Forum Moderators: phranque

Message Too Old, No Replies

what's an acceptable downtime for host backup?

my server has been unaccessable for 2 hours

         

amznVibe

10:31 am on Jan 12, 2003 (gmt 0)

WebmasterWorld Senior Member 10+ Year Member



I am sure the instant reaction is ZERO time is acceptable
for downtime, but my host has been down now since 3am EST to 5am EST.
Normally its alot shorter than this. I think they are a victim of their own success.

They say they doing nightly backups from 4am to 5am EST
which explains extreme lag but this is getting worrysome.

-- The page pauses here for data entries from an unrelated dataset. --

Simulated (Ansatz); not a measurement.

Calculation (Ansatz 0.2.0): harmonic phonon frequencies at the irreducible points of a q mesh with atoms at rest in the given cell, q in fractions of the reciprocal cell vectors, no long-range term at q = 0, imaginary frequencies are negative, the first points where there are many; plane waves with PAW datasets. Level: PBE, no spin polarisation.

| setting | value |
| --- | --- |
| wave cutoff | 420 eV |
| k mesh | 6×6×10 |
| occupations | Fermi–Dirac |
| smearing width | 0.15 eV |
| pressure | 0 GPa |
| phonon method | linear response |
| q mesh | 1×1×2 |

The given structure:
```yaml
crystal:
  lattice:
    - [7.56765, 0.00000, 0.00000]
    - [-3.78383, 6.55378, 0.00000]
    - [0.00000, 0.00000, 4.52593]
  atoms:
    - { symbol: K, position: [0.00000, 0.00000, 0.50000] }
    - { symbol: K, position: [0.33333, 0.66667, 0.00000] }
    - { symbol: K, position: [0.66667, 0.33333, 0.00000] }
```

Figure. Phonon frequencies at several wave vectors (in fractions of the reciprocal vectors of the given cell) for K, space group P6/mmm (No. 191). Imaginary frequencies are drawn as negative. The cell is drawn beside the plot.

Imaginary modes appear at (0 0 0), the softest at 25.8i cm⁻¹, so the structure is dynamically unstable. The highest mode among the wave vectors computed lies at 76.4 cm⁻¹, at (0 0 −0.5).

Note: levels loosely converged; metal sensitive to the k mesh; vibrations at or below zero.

They are always open to my suggestions and do things for me
like minor software updates within an hour so I don't
want to bail out on them (also have like a dozen clients on
that server that I am responsible for).

What technical solutions can I ask them to do to their server backup
to speed up the process or allow some bandwidth in and out of it while this is happening?
(it's a "standard" apache server)

Thanks for any ideas! -aV-

amznVibe

12:47 pm on Jan 12, 2003 (gmt 0)

WebmasterWorld Senior Member 10+ Year Member



Just to follow up on this and possibly help other people with host issues in the future:

seems like my host does nightly rsync backups and then weekly full backups,
and somehow they both triggered at the same time while there was decent server traffic

caused the server memory to go too low and it crashed!

just bothers me it took someone two hours to discover and correct the situation...
they have at least 98%+ uptime since I have been with them though...

-aV-

sem4u

12:51 pm on Jan 12, 2003 (gmt 0)

WebmasterWorld Senior Member 10+ Year Member



It would bother me as well, especially as some sites depend on visitors all around the world.

Can't they take a backup and keep the service level up at the same time?

amznVibe

1:08 pm on Jan 12, 2003 (gmt 0)

WebmasterWorld Senior Member 10+ Year Member



well they had two backups churning away, the partial and
the full, and aparently with the traffic it was just too
much... they just told me now there was some additional
time needed to bring the server back up because they were
checking the entire drive for errors since there was a
fatal crash...

If this happens once a year I can live with it... but if it
happens again this year I might have to have a serious talk
with a senior tech there...

bird

2:01 pm on Jan 12, 2003 (gmt 0)

WebmasterWorld Senior Member 10+ Year Member



Most hosts seem to guarantee 99.9% uptime, which means the site can be down a maximum of 3.5 days per year. Even 99.99% uptime still allows for more than 8 hours. That makes it kind of hard to judge a single incident. What's their record in the long run?

<added>Zero downtime would require physical redundancy of the server with automatic switchover mechanisms in place. That can be had, but is very expensive.</added>

chiyo

2:20 pm on Jan 12, 2003 (gmt 0)

WebmasterWorld Senior Member 10+ Year Member



99.9% would be 4-5 hours a year surely?

That to me is acceptable and is what our host offers. I'm just an amateur, but would assume that this situation may have been a bit unprofessional on the part of your host.

Im sure large hosts have all sorts of back up systems and system monitors to prevent that exact case happening, as Bird sugegsted. I think our host does mention that "redundancy" word in their FAQ's on their server set, and it impressed me though i wouldnt have a clue what they were on about.

Timing is no excuse. Early morning in the US is actually our own peak times, so unless their clients have 90% or more North American users its not that much of a good excuse.

If i was happy with all the other aspects of their services however i would be happy with a report if what they have learned from the experience and what they are doing in future to prevent them, and would give them another chance or two.

bird

3:23 pm on Jan 12, 2003 (gmt 0)

WebmasterWorld Senior Member 10+ Year Member



I demand a recount! ;)

Looks like a slipped a decimal. 99.9% is 8.76 hours a year. Consequently, 99.99% is less than an hour (53.56 minutes).

Just for the sake of completeness, the 98% uptime mentioned in the second post would allow for almost a week of downtime per year. I'm not sure if I would be happy with that.

Btw: Redundancy can be applied to many different things. Most commonly that is to connectivity and routing. But to prevent downtime on genuine server crashes, your site would need to be hosted on two seperate machines at the same time, which is rare.